When I was walking my dog Humphrey through the churchyard of Godalming parish church, I discovered the story of the new memorial bench, which is a replacement for the previous dilapidated wooden bench removed in 2018.  Like the previous bench, the new bench is dedicated to the DIG campaigners, Megan Du Boisson, Berit Moore (Stueland), Mary Greaves and Sir Peter Large. So, who were these people and what was DIG?

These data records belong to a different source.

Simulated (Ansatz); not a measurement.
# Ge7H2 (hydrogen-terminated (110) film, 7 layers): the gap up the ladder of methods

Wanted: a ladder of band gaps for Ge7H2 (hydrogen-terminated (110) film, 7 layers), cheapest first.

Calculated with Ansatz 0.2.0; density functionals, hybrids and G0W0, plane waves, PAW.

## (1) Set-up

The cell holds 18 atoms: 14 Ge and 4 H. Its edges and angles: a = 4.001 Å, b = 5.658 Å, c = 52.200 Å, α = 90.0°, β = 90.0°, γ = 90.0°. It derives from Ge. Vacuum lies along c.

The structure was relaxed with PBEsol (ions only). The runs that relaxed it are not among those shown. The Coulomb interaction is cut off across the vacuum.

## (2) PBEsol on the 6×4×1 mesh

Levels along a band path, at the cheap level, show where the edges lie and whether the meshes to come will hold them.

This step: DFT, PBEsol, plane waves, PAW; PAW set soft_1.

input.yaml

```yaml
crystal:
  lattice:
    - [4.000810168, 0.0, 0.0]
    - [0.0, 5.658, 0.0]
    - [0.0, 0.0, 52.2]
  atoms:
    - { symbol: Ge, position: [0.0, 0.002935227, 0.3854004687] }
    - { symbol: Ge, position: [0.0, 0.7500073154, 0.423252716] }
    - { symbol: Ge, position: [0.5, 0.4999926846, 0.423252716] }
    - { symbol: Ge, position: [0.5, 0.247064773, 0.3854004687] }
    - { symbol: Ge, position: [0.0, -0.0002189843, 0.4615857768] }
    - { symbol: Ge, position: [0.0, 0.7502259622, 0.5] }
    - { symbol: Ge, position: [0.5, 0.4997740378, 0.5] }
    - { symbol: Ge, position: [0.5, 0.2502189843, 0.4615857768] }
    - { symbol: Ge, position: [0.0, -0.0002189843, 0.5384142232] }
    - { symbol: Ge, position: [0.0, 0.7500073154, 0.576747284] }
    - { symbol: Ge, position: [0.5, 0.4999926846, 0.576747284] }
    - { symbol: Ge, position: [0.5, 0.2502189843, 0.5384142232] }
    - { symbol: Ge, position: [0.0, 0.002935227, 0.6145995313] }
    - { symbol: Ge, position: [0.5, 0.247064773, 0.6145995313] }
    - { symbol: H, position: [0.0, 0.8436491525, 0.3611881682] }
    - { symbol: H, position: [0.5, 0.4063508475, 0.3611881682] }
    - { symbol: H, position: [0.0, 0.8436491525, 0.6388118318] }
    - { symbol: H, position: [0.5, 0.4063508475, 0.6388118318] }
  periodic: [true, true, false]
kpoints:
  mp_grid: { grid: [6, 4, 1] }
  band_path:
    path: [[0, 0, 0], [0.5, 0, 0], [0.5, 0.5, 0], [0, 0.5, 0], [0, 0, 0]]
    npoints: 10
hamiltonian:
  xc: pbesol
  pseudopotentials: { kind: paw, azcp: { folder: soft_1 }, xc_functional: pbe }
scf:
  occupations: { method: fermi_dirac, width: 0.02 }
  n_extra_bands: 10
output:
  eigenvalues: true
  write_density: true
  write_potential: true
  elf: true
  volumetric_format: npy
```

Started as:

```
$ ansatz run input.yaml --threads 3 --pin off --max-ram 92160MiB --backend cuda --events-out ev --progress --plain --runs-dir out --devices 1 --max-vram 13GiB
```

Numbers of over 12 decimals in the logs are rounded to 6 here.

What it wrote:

The Disablement Income Group (DIG) was a disability pressure group formed in Godalming when Megan du Boisson and Berit Moore wrote a letter to The Guardian newspaper on 22 March 1965.  DIG was one of the first pan-impairment pressure groups in Britain, and campaigned to highlight the inequalities in welfare provision for disabled people – at a time when married disabled women were entitled to no financial support – and to campaign for a comprehensive disability income. This campaign was instrumental to the creation of a series of new social security benefits in the 1970s. DIG was significant as its leaders were themselves disabled. For this reason, many consider DIG to represent one of the key organisations in the beginnings of the modern disability movement in the United Kingdom.

Berit Moore (Stueland) who died aged 75, was well respected in disability reform circles and is credited with providing the phrase that became the title to the BBC radio programme “Does He Take Sugar?”, while reflecting to a BBC producer on attitudes to disabled people. She never allowed her disability to stop her fighting for what she believed in. Amongst her many activities outside of disability campaigning, she translated into English The Little Red Schoolbook (1970), which at the time was a controversial manual for schoolchildren written by two Danish teachers featuring information about sex and drugs. When it was published in the UK it was the subject of a successful prosecution under the Obscene Publications Act.

Megan Du Boisson was a Director and the secretary of DIG, she contacted a number of sympathetic MPs and peers from each of the three main parties, supporting them to table repeated questions about provision for disabled people. She was also instrumental in organising successful rallies in Trafalgar Square in 1967 and 1968, the second of which coincided with the United Nations Year of Human Rights. In the first issue of DIG’s magazine Progress, in 1968, the continued failure of government to address the needs of all disabled people was presented as a human rights issue – an historic moment. Megan died in a road traffic accident in 1969, but she had already started the ball rolling for disability benefits.

Mary Greaves, worked as a civil servant until her retirement, when she was awarded the MBE. Then she travelled the country investigating employment opportunities for disabled people. The information she gathered became the basis of her book “Work and Disability: Some Aspects of the Employment of Disabled Persons in Great Britain” which was published in 1969 and became a standard reference work. When Megan Du Boisson died, Mary Greaves took over as Director of DIG. Mary’s parliamentary skills assisted Alf (later Lord) Morris in getting the Chronically Sick and Disabled Persons Act (CSDPA) on the statute book in 1970. That act introduced the orange (now blue) badge scheme. It gave disabled people rights to social care provision. She also worked with Harold Wilson to ensure that the Open University provided facilities for disabled people. She was awarded the OBE for her services to the disabled.

Sir Peter Large entered the scene in the 1970s, he was responsible for persuading the government to introduce what was then known as the Mobility Allowance. Without it, hundreds of thousands of disabled people today would not have a car through the Motability scheme. He was also the major player in having building regulations changed in 1985 so that new buildings had to be accessible to disabled people; the results are around for all to see. He also chaired the committee whose report eventually led to the Disability Discrimination Act (DDA) in 1995.

Godalming should rightly be proud of the difference that DIG and those who supported it made in helping to create a more equal society.